In jdtrat/rlsims: Simulate Reinforcement Learning Agents in R

knitr::opts_chunk$set(
  collapse = TRUE,
  comment = "#>"
)
library(magrittr)

library(rlsims)
library(ggplot2)

Introduction to K-Armed Bandits

Multi-armed Bandits, also called $K$-armed Bandits, describe a type of reinforcement learning problem whereby an agent selects one of K possible arms for any number of trials. After each selection, the agent experiences a reinforcement which influences the agent's action on the next trial. Multi-armed bandits can help formalize a number of real-world problems. Consider a developer who wants to try different application icons and find which one is most appealing to customers and maximizes the number of downloads. They might use a multi-armed bandit to learn which $k$-icon maximizes positive reinforcements (number of downloads).

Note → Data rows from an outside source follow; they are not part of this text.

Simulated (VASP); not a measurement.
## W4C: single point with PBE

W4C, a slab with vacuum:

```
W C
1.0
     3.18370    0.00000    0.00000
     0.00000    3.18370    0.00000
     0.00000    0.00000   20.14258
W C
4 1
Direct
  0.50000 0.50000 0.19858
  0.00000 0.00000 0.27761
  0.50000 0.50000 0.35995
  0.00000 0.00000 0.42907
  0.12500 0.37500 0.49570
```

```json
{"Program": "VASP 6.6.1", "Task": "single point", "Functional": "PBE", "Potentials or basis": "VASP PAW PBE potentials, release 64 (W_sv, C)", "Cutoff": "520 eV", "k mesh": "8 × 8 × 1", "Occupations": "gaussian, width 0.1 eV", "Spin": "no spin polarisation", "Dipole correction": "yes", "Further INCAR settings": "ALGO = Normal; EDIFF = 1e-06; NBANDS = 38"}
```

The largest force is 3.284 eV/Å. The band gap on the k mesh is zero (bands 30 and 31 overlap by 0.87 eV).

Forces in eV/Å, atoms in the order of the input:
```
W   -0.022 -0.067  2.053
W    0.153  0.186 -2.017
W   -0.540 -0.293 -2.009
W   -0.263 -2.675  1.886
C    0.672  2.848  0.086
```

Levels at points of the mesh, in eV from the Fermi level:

Similar ideas are explained in greater detail in Alksandrs Slivkins textbook, Introduction to Multi-Armed Bandits. In the introduction, Slivkins describes the key points of bandit algorithms, highlighting the tradeoff between "exploration and exploitation: making optimal near-term decisions based on the available information." Exploration involves selecting new arms; exploitation involves selecting the arm that previously led to the best reinforcement.

This tradeoff is often formalized with a decision-making policy, describes how an agent makes a choice. In this package, we have implemented three widely-used policies: greedy, epsilon-greedy, and softmax.

An agent with a 'greedy' policy will always select the arm with the highest expected value. If, as in the first trial, all arms have the same expected value because they have not been sampled, the agent will choose randomly.
An agent with an 'epsilon-greedy' policy has a parameter epsilon, which describes the propensity to explore the action (arm) space. The higher the epsilon, the more likely the agent is to select a random action; the lower epsilon, the more likely the agent is to select the exploitative action (one with highest expected value).
An agent with a 'softmax' policy has a parameter tau, which describes the propensity to explore the action space. The higher the tau (temperature), the more random the actions; the lower the tau (temperature), the more exploitative the actions (e.g., lower temperature increases the probability of taking the action with the highest expected value).